Remembering on Memorial Day
Honoring the fallen
As you stand amidst the undulating sea of red, white and blue, you see a young mother with small children, kneeling at a gravesite, her hand atop a tombstone and head bowed. You see parents weep openly at the site where their child has been laid to rest, far too soon. You’ll see flowers and mementos, coins placed on grave markers by those who have visited, and flags. So many flags.
If you close your eyes, you can almost hear the sobs and feel the despair of those who have lost a mother or father, son or daughter, brother or sister. You can imagine the young boys and girls who, for many years to come, will feel that life is so unfair every time they watch as classmates are joined by their parents at school dances, scout meetings and more.
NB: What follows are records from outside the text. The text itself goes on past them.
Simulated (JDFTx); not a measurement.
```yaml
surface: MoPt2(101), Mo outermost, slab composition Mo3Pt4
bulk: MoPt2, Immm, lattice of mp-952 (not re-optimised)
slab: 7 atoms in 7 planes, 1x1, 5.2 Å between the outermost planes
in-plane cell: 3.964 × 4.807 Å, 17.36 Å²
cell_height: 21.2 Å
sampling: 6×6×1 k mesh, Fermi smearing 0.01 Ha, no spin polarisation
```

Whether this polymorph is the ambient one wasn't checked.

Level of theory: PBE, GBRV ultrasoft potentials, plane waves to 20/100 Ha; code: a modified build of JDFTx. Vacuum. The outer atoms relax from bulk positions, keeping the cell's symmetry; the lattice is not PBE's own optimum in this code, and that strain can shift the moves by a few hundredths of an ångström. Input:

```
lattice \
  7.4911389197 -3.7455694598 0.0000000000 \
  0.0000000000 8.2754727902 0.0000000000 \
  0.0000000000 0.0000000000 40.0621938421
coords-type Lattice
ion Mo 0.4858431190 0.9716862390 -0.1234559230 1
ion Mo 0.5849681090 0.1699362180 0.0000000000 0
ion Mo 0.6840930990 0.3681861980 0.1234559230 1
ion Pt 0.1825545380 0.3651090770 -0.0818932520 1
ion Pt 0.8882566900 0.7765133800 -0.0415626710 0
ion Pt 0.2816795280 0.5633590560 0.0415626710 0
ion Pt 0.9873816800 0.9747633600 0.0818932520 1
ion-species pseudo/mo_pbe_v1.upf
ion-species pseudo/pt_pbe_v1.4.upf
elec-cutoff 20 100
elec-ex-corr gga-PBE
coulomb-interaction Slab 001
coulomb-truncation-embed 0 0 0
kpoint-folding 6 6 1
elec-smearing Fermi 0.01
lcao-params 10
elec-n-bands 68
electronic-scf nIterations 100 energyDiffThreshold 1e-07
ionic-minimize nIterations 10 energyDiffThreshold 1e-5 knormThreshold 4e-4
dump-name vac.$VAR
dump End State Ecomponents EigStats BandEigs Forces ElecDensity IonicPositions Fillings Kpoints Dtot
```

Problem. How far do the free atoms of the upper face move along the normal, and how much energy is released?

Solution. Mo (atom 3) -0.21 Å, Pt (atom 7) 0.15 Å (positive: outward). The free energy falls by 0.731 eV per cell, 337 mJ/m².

This is a solemn place, a reminder of the real purpose of this day of remembrance. Memorial Day. It’s not about the barbecues and beaches, boating and beers. It’s about the brave men and women who have lost their lives defending our country in the name of freedom.
That freedom is the reason we have the right to voice our displeasure with those who govern our country, our states and our cities. Those heroes have ensured our right to show up and protest when we disagree with the actions of our leaders. We owe all of these men and women and the families they left behind a debt greater than we can ever hope to repay.
Regardless of the many ongoing conflicts, the fighting and the civil unrest, this is still the United States of America, the greatest country in the world. Sadly, it seems that many forgotten the “United” part. And that’s such a disservice to the many whose lives are remembered in this and so many cemeteries throughout this country.
May God bless America and lead us back to the greatness of which we are capable. It’s time.